The Tesla factor is fuelling international focus on electricity’s potential for shifting global transportation away from reliance on fossil fuels. But electricity remains a bit player in the real world of renewables and their current and future role in displacing oil and gas as the main engine of people and goods movement.
Migrating transportation to energy sources other than fossil fuels is critical to reducing the contribution to climate change from man-made global greenhouse gas emissions (GHGs).
Growth in the use of wind and solar photovoltaics in electricity generation, especially in China, provides some optimism for slowing global emissions of carbon and other GHGs.
But electricity, as the International Energy Agency (IEA) notes, accounts for only one-fifth of global energy consumption.
Heating (52%) and transportation (28%) are the main energy consumers. The IEA’s Renewables 2018 report predicts that, over the next five years, bioenergy will account for 30% of the growth in renewable energy consumption and will become the leading renewable energy producer.
The good news for the renewable energy sector is that the IEA sees the contribution of renewable technologies to meeting global energy demand increasing by one-fifth over the next five years. However, even with that growth, renewables will still account for only 12.4% of the energy pie. Fossil fuels will continue to be the world’s energy workhorse.
The Tesla effect should not be underestimated. It is rapidly changing the way consumers view options for private automobile investment and use.

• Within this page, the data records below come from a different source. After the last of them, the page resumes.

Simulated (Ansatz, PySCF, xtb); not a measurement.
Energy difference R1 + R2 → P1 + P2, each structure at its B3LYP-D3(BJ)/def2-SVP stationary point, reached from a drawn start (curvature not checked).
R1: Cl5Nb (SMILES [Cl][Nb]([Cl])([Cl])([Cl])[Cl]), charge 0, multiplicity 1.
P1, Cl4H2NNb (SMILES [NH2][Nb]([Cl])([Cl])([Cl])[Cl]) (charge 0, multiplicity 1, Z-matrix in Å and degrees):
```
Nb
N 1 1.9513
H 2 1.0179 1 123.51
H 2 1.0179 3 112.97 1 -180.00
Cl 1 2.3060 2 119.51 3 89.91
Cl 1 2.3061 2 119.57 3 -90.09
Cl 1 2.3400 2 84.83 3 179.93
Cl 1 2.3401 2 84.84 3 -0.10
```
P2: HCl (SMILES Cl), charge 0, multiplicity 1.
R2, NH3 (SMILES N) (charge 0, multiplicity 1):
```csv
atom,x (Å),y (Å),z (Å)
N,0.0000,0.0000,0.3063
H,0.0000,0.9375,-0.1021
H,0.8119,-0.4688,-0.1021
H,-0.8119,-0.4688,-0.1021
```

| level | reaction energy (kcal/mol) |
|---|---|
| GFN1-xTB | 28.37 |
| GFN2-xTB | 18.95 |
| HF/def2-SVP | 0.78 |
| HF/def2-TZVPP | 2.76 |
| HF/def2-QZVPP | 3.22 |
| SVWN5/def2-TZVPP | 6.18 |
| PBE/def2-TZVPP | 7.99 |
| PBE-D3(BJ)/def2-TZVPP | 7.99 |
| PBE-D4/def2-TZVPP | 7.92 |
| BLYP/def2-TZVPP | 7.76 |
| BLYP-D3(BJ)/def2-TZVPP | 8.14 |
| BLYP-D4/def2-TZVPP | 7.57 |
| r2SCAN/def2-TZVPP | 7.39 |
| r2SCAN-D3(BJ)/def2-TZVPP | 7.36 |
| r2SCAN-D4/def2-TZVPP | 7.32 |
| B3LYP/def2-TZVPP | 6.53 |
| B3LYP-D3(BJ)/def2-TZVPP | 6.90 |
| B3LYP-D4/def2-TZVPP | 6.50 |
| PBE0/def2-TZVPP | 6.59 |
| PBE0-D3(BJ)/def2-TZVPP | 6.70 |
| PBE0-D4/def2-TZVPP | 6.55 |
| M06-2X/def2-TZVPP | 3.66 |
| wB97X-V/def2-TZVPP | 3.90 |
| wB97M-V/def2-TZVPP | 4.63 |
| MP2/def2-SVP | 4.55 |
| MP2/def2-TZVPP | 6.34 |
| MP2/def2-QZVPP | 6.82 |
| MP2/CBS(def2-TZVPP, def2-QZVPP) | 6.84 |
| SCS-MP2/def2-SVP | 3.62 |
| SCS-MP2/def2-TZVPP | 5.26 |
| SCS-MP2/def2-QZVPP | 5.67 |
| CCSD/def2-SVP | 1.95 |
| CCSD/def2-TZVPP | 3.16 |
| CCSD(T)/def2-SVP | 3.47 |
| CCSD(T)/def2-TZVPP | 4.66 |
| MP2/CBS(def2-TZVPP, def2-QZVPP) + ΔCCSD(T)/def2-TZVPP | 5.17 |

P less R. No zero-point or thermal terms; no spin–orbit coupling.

But Elon Musk’s ambitious automotive initiative remains far more a long-shot challenger than a legitimate contender in the world’s transportation power rankings.
Continued development of fossil fuel alternatives should gradually help wean the world from oil and gas dependence; however, there are still no legitimate replacements, be they solar, wind, electricity or bioenergy, with the properties needed to displace fossil fuels from their predominance atop the heating and transportation power pyramid.